It depends on how important this problem is. Is this part of his nature, something you (and maybe he) both want to change? Or is this something YOU want HIM to change, yet he doesn't see that change as being important enough to engage him in correcting the behavior? Or is this something that he does without thinking, possibly because whatever this is has never been important to him in the past, and he just can't seem to ramp up his attention to it even though he knows it bothers you?
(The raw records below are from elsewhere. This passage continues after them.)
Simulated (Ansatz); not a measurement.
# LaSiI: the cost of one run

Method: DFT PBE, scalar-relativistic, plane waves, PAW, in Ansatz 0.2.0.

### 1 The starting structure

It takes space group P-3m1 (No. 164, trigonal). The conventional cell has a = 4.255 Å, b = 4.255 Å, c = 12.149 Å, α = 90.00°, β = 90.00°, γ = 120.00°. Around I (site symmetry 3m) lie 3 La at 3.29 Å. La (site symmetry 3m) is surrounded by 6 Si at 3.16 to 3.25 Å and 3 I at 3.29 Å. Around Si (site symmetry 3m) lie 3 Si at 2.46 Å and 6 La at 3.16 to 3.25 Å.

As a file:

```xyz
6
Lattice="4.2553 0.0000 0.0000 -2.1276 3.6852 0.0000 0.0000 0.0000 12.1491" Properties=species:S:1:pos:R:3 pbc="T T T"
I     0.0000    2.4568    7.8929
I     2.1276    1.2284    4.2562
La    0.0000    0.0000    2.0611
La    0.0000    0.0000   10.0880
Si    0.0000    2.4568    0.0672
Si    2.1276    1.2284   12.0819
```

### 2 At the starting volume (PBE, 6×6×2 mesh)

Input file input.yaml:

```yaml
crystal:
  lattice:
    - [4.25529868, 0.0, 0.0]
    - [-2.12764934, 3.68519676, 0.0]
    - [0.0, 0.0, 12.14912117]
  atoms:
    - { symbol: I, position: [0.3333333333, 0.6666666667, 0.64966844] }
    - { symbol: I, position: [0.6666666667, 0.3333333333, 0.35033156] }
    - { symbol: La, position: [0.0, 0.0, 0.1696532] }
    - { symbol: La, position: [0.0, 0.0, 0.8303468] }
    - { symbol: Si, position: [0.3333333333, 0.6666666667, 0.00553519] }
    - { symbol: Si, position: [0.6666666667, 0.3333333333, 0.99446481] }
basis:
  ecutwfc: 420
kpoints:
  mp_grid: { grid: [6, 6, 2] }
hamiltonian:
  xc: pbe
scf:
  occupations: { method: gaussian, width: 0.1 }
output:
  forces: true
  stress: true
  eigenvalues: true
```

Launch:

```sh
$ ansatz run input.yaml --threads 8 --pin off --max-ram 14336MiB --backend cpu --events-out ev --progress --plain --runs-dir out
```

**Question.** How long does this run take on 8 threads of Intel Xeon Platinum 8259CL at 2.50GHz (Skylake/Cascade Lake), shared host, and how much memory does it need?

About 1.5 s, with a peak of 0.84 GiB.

Lots of possibilities here, and they all depend on how you and he each perceive the behavior. When you get right down to it, perhaps it's more a matter of "This may not be that important to YOU, but it's unbelievably important to ME. If you really care for me, you'll make every effort to change this behavior. Will you do this FOR ME? Will you allow me to 'be a nag' about this with you simply because you love me and want to make me happy?" That would pretty much lay it out there for him. You would be making it a "deal breaker" issue, and if he won't allow it to be important for HIM, then the relationship may be on a quick spiral downwards. On the other hand, if he WON'T see how it's important to you or MAKE it important to him, then the relationship may well spiral downwards anyway--it would just take longer.
If it really is NOT a big thing, but you just can't stand it any more, then maybe leaving notes around the house to remind him will help. Tough call from this distance, not knowing more than we know.
Best wishes in this, BMind. You deserve the very best, and I sincerely hope he believes that as well.